The grandniece of Kathleen Snavely, the oldest living Irish person who died in New York state on Monday at the age of 113, attributed her long life to hard work, love, family and the odd Manhattan cocktail.
Mrs Snavely was 113 years and 140 days when she died at a nursing home in Syracuse, her hometown since leaving Ireland as a 19-year-old immigrant in 1921.
Born on February 16th, 1902, Kathleen Hayes Rollins Snavely was the 16th oldest person in the world at the time of her death and the sixth oldest in the United States.
A native of Feakle, Co Clare, she was listed on the 1911 Irish Census as an eight-year-old scholar. Her father Patrick (42) was described as an agricultural labourer and there were three other members at her family home: mother Ellen and her sisters Anna May (9) and Lena (1).
A successful businesswoman, she founded and ran a dairy in Syracuse with first husband Roxie Rollins. She outlived him by 47 years and her second husband Jesse Snavely by 27 years.
She also outlived some of her second husband’s children. She had none of her own but had an extended close family.
"She was a pull-yourself-up person," her grandniece Donna Moore told The Irish Times. "She came over to a whole new world at 19 and left everything she knew and loved behind."
Asked about the secret of her aunt’s long life, Mrs Moore said: “Her spirit, hard word and two good loves - she two wonderful husbands, a wonderful family and maybe the occasional Manhattan.”

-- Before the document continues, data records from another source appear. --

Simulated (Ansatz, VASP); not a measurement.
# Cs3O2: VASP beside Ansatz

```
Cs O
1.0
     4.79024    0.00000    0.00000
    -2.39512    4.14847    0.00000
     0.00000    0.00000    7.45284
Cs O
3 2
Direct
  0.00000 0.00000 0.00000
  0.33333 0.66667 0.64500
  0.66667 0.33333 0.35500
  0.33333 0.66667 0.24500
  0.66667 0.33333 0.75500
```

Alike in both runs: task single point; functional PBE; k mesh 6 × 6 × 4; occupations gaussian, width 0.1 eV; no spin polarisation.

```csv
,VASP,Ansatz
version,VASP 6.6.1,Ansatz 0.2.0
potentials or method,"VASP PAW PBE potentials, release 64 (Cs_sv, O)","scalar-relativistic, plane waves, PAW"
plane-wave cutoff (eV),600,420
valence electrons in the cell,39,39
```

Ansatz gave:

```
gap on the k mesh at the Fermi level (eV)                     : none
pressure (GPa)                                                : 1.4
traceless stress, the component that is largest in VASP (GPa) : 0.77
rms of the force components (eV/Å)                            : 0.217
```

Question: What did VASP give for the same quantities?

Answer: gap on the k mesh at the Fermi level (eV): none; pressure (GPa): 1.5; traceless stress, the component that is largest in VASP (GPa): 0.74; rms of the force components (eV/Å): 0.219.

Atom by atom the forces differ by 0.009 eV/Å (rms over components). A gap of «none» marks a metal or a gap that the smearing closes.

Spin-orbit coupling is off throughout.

Kathleen arrived in New York on September 30th, 1921 on the ship, the Scythia, from Queenstown, now Cobh, in Co Cork, according to the immigration records at Ellis Island, then a hub for new emigrants.
Two world wars and 18 presidents
She married Mr Rollins, a young cook, in 1924 and they opened the Seneca Dairy in 1933 during the depths of the Great Depression. She lived through two world wars and 18 American presidents.
Mrs Moore said she and her husband Bruce met her grandaunt for the last time in April. Still business savvy at the age of 113, Mrs Snavely chided her grandniece for not selling another relative’s house more quickly to avoid the costs of holding on to the property.
“She yelled at me for not selling the house,” she said. “She always had a laugh.”
Her grandniece said that Mrs Snavely continued to check her financial statements on monthly visits from her lawyer right up to her death.
“She was a wonderful lady, sharp as a tack,” she said. “She was very quick-witted and a very nice, very caring person. Everybody liked her. She just had a way about her. It is the end of an era in our family.”